Without papers
Nigeria's Housing Minister, Ahmed Dangiwa, says 90% of lands remain unregistered, causing an estimated $300 billion loss.
Nigeria’s Minister of Housing and Urban Development, Ahmed Dangiwa, said over 90 percent of lands in the country remain unregistered, leading to an estimated $300 billion loss. Speaking at the National Land Registration and Documentation Programme (NLRDP), he attributed the issue to a slow, cumbersome, and expensive land registration process that has been non-compulsory since its inception in 1883. This lack of systematic land governance has made it difficult for landowners to leverage their assets for economic purposes. Other challenges include the absence of credible property data, limited access to land records, and restrictive policies like the Land Use Act of 1978.

Government officials at both federal and state levels have made similar statements for decades without taking meaningful action. It is a well-known issue, and there is broad consensus that resolving it is fundamental to unlocking real estate wealth in the country. Despite multiple attempts, efforts to amend the Land Use Act have been unsuccessful. It remains to be seen whether President Tinubu will apply the same vigour to land reforms as he has to tax reforms.

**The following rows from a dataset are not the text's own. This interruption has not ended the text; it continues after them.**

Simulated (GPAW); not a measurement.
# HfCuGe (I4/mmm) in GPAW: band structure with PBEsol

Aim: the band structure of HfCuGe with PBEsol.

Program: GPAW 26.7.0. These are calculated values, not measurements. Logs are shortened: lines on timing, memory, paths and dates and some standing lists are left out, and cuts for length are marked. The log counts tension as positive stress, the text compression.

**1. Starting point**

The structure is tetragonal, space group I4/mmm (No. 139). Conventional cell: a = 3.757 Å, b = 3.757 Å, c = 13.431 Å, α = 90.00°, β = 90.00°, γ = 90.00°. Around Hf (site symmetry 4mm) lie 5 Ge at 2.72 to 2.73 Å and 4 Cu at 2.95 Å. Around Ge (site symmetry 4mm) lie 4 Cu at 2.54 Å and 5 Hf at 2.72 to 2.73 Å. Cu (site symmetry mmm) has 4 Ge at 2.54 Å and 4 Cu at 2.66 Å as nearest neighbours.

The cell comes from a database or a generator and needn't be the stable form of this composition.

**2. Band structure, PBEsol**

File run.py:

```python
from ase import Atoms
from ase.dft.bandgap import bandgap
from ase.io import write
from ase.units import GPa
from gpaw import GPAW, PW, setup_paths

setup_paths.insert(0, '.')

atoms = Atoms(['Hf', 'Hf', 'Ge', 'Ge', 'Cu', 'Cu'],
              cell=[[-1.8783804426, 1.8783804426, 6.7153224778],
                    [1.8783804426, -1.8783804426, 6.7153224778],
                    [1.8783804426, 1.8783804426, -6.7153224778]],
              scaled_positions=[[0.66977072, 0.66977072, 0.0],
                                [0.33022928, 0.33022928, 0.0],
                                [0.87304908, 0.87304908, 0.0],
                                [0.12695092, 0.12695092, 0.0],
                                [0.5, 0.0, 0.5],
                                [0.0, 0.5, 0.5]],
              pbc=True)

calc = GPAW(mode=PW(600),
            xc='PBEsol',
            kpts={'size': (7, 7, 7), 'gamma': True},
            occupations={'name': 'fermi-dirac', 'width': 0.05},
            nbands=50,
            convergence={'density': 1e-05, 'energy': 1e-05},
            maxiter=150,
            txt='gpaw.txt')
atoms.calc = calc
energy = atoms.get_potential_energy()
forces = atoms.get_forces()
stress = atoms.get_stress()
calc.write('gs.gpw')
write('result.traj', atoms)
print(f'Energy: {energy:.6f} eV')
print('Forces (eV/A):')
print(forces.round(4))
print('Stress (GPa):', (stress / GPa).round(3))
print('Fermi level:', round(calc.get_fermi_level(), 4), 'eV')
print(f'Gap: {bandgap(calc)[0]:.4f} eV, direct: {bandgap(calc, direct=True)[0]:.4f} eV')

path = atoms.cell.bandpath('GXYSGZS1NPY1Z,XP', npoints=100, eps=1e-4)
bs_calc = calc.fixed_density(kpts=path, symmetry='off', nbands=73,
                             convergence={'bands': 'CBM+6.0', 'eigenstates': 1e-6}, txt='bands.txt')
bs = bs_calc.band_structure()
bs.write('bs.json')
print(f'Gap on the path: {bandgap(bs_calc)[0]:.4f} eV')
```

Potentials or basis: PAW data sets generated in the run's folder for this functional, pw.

Throughout human history, wealth has been closely tied to land and the availability of resources to cultivate it for value creation. While it is unclear how the Minister arrived at the estimate that Nigeria's lack of land titles has tied up approximately $300 billion in capital, this figure may not be far from reality. What is certain is that unregistered land titles in Nigeria have significant implications, including a lack of legal protection that leaves owners vulnerable to disputes and challenges to their ownership. Additionally, there is a higher risk of encroachment by third parties, a slower pace of property transactions—whether buying, selling, or using land as collateral—and overall limited investment potential.